By SETH J. FRANTZMAN
Why isn’t the media telling the story of Kurdistan’s openness to Jewish history and people?
For years and years Israelis and Jews complained about the rampant anti-semitism in the Middle East, the extreme views that borrowed heavily from Nazi propaganda re-packaged and used against Israel and Jews, the cleansing of Jews from almost every country in the region, the destruction of Jewish holy sites, synagogues, cemeteries, communal life, and property. It was an unprecedented destruction of Jewish history that had existed for thousands of years as the Jews or Yemen or Iraq were forced to flee and every evidence of their having ever existed was erased. Rarely in history has a minority with such deep roots in a region been completely erased in just a few decades.
And in not one of these countries in the region is there any sorrow over that. Just a book by an Israeli author about the Middle East is so controversial it cannot be shown at a book fair in Egypt. A movie about Jewish life raises protests in Morocco or Egypt or elsewhere. Its not a question of “Israel,” it is a vicious visceral hatred of Jews. No matter that Jews like Albert Memmi supported resistance to colonialism in North Africa, you’d be hard pressed to find anything in north Africa that wants to teach about Jews in schools or university. If you asked students from Yemen to Damascus about Jews, they’d deny Jews ever even existed in their country, far be it from remembering the old Jewish quarters and the contribution Jews had for their countries. Unlike in Europe, where at least they memorialize the Nazi Holocaust that most European countries collaborated with, in the Middle East the concept is just to banish Jews from history.
Moreover in places like Egypt or Libya or elsewhere the present anti-semitism is so deep that everytime someone wants to insult a politician they accuse him of being a Jew, which is the reason Mubaraks regime called its enemies “Jewish Ikhwan”, which is why Mubarak was also portrayed as a Jew, which is why Qadafi was called a Jew, which is why Saudi imams accuse Iran of working with “the Jews” (not with “Israel” mind you), and why Iran accuses the region of being in a grip of an “Jewish, ISIS” conspiracy.
In this region, Holocaust denial is mainstream, and there are even contests for cartoons to deny the Holocaust in Iran, as part of their way to “get back” at Europe…so to get back at Europe for free speech, they punish the Jews by mocking the Holocaust. Because in the Middle East, “the Jews” are always the group everyone can hate and it is considered laudable. Even in Turkey the leaders until recently would blame shadowy “banking” conspiracies, clearly linked to “Jewish international finance”, for their problems.

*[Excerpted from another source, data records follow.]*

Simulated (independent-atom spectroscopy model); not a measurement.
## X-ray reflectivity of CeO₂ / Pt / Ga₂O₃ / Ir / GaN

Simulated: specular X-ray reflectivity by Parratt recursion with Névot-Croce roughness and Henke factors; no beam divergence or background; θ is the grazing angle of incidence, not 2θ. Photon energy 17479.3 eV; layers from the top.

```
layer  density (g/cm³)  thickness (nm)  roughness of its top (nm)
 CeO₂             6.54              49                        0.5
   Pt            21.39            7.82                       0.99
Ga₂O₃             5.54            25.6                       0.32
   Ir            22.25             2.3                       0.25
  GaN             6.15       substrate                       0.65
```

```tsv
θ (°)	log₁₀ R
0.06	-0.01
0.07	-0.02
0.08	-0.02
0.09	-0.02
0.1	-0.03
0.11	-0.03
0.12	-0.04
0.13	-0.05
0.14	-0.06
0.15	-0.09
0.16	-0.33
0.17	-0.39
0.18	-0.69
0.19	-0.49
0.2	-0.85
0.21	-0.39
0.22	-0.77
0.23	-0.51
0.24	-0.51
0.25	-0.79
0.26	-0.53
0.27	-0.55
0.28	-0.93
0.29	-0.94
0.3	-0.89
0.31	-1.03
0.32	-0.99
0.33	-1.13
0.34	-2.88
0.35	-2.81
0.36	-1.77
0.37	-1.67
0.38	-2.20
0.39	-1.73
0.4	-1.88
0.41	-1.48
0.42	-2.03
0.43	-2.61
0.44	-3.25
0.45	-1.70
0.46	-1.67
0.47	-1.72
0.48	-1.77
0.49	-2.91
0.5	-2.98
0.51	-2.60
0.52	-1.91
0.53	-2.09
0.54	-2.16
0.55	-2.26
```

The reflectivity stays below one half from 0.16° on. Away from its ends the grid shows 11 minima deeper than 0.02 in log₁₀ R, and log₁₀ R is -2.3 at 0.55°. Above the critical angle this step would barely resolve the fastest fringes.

But there is one place where unlike the small Jewish minorities in Tunisia or Morocco, there is a relatively positive and healthy relationship with the Jewish past, and that is in Kurdistan. It’s the one place where books about the Jewish past and Jewish figures are sold in stores in Erbil. It’s the one place where there isn’t daily sermons against Jews, and the one place trying to revive and discuss Jewish history.
And what is odd is that despite the Kurdistan Regional Government, and Kurdistan Democratic Party’s efforts to commemorate the Farhud or pogrom against Jews in Iraq, and to seek links with Jewish communities, there is too much of a wall of silence from Jewish media around the world. When there isn’t silence and disinterest, what I’ve seen is sometimes actual mocking, suspicion and negative views of Kurdish efforts.
Why is that? The same journalist that would suck up a story about some tiny coexistence in Tunisia, or write about “Muslim rescue during the Holocaust,” when you have an autonomous government seeking out relations with Jewish communities, sometimes spurns it and casts aspersions on it.
I hear stories about the most ridiculous comments by journalists in some Israeli or Jewish media, attacking Kurdistan’s work. Why is that? The one place that welcomes Jewish media, that says come and see, is the place that the media has contempt for? If a Saudi imam who for decades called Jews “pigs and monkeys” decided to say that some Jews were not pigs and monkeys, the press would flock and say “moderation” and “isn’t this amazing”…but a whole area where people are openly tolerant and openly supportive even of Jewish historical memory, history and open to Israel, is the one place where there is too often a kind of contempt for them. A suspicion, as in “how can they like us”?
There is a very real and interesting story to be done about Kurdish-Jewish relations and history, and a comparison with the regional state of affairs relating to anti-semitism and history. And media should not spurn that or mock it, or have just a critical eye about it.